War Sum Up @ Macao Cultural Centre - 27 June, 2015

War Sum Up is a highly visually alternative opera, merging Japanese manga images projected on stage with classic warrior texts. Fuelled by a mash-up of chamber pop, electronic and new classical music, the piece has been received with great acclaim after its premiere in Riga in 2012.

Conceived by experimental Danish theatre Hotel Pro Forma and performed by Grammy award winners Latvian Radio Choir with a score by British symphonic art-pop ensemble The Irrepressibles and Latvian composer Santa Ratniece, the piece is a pioneering artistic reflection on the brutal, yet fascinating nature of war.

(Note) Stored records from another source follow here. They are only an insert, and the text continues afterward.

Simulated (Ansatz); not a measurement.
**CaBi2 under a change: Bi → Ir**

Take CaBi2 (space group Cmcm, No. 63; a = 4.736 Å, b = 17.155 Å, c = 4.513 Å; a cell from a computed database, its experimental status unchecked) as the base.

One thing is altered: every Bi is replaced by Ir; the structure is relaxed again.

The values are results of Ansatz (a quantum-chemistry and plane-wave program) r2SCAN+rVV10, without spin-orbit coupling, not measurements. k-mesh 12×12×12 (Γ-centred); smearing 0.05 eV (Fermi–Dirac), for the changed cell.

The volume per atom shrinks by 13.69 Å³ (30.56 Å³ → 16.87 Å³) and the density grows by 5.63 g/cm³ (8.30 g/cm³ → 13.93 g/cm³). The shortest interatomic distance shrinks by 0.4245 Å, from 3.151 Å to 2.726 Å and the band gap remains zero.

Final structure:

Through a blend of striking light effects, smashing sets and technical innovation, 12 singers appear on stage wearing costumes by fashion designer Henrik Vibskov, to tell a story with three main characters: a soldier who suffers from Post-Traumatic Stress Disorder, the spectre of a Warrior killed in battle and a Spy who became a superwoman in order to survive. Playing with light and darkness, the strong visuals are accompanied by a mix of sounds blending in men and machines as metaphors for an endless scourge of the human existence.

War Sum Up looks to push our senses to the limits, while offering it’s audience a chance to reflect on a universal subject, materialized in a visual manner that it hopes will encourage us to look at the world with new eyes.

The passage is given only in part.